Why not if there is a thunk type boundary between the ILE call stack and the
GC call stack?  The native ILE code calls what it sees as a service program
or is patched at the powerpc code level to branch to the GC code.  There
would have to be a 2nd entry point for the GC function that the ILE proc
would call.  This entry point would perform the thunk, that is the initial
setup of the GC run time environment. Once in the GC code the program runs
as PASE GC code runs.

> There just seems to be too many things preventing
>the ability to scan all possible types of memory for a "root set" as a
>starting point to be searched for possibly "live" pointers and objects.
>The current stumbling block is a test program packaged with the gc that
>tries to malloc a bunch of pointers in a function call and intersperses
>these with garbage collections:
>
>     uniq(GC_malloc(12), GC_malloc(12), GC_malloc(12),
>          (GC_gcollect(),GC_malloc(12)),
>          GC_malloc(12), GC_malloc(12), GC_malloc(12),
>          (GC_gcollect(),GC_malloc(12)),
>          GC_malloc(12), GC_malloc(12), GC_malloc(12),
>          (GC_gcollect(),GC_malloc(12)),
>          GC_malloc(12), GC_malloc(12), GC_malloc(12),
>          (GC_gcollect(),GC_malloc(12)),
>          GC_malloc(12), GC_malloc(12), GC_malloc(12),
>          (GC_gcollect(),GC_malloc(12)),
>          (void *)0);

>Now what happens is a routine called GC_push_regs (called within
>GC_malloc) attempts to "mark" pointers contained in registers (which
>are in all probability being used to pass parameters) in an attempt to
>protect those objects pointed to from being reclaimed. On most
>platforms a platform-specific inline assembler version of the routine
>examines registers and allows marking of objects pointed to by pointers
>contained in those registers. This can't be done in the native 400
>environment (inline assembler, register access, that is), however a
>generic version written in C and using a setjmp() trick which at least
>compiles on the 400 also fails to do the necessary marking.

I dont follow completely, but why would any of the pointers being passed
from ILE code be GC_malloc allocated data? So why would it matter what the
GC memory management did?  More broadly, at the powerpc assembler level, you
can do whatever you want with the PPC registers.
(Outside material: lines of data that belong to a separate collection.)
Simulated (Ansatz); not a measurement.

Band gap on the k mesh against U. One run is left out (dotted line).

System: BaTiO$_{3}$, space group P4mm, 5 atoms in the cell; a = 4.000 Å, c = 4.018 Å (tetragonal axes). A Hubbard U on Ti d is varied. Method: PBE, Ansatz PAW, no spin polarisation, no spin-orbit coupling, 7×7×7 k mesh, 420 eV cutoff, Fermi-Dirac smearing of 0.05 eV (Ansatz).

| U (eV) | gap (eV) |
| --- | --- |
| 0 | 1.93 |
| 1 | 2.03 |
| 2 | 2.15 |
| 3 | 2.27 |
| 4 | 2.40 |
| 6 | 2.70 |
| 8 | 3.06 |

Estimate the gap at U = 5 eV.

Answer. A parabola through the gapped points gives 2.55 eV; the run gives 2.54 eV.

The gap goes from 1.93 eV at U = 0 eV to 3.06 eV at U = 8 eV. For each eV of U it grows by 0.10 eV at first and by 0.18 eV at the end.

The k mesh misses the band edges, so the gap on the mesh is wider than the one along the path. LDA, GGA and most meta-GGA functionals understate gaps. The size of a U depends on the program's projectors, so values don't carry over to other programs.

>(As regards your initial post of executing PPC code in a user space
>object, another e-mail directed to me suggested that this may be
>possible on earlier versions of OS/400, but on something like V5R3
>(which I'm using for teraspace enablement) it becomes nigh on
>impossible because of user space object pages being marked "not
>executable" by the OS and causing an exception when an attempt is made
>to branch to code within such a page. Don't know for sure because it's
>not something I've tried myself...)

would be good to know if this is a security level thing or not.